St. Luke the Apostle
He is the 3rd Evangelist, the writer of the Holy Book of Acts and the partner of St. Paul in his ministry trips. Ibevanios mentioned that St. Luke was one of the seventy disciples and one of Emmaus’ disciples. Other scholars mentioned that he was a Gentile from Antioch and converted to Christianity very early around 36 AD by one of the disciples. He met St. Paul in his 2nd ministry trip on his way to Macedonia and accompanied St. Paul to Philippi (Acts 16:9, 16:6-8, 16:10). After the founding of the Philippian Church, St. Luke remained there to take care of it until he met again St. Paul on his last trip to Jerusalem. He accompanied St. Paul in his imprisonment in Caesara and Rome till the martyrdom of St. Paul.
In reality, St. Luke was a very humble person, although he wrote his Holy Gospel and the Holy Book of Acts he did not mention much about himself. He remained honest and faithful to St. Paul as he mentioned to St. Timothy “Luke alone is with me” (2 Timothy 4:11). He was martyred in his 84th year in Elaea in Greece and his relics with those of St. Andrew the Apostle were transferred to the Apostles’ Church in Constantinople as mentioned by St. Jerome.

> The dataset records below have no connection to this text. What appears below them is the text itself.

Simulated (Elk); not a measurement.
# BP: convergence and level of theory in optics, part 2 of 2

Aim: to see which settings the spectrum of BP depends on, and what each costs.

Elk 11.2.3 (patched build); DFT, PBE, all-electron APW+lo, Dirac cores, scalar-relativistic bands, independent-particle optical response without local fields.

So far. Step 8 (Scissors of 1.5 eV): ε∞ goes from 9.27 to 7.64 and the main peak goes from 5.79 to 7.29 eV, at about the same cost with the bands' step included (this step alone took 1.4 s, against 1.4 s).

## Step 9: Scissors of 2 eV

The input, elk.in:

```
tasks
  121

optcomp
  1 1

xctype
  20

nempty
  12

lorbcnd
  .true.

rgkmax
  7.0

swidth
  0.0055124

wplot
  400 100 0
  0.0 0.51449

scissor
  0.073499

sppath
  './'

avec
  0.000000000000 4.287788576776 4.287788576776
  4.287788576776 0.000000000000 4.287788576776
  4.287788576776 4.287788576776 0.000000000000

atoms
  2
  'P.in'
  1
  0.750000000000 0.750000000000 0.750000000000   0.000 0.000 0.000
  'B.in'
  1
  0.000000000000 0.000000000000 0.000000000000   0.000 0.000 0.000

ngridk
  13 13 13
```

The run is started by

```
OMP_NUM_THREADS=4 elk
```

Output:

St. Luke wrote his Holy Gospel based on what he heard from witnesses as St. Mary the Virgin to a well-to-do-man from Alexandria, called Theophilus about 70 AD. He wrote the Holy Book of Acts recording the history of the Church beginning from the Ascension of the Lord to the 2nd year of Paul’s imprisonment in Rome and so he is the true father of the history of the Christian Church. He was a physician (Colossians 4:14) and so he presented the Lord Jesus Christ in his Holy Gospel as the true physician for the human race and the true Savior of the world. Also, he was painter and to him it belongs the honor of painting the first portrait of St. Mary the Virgin.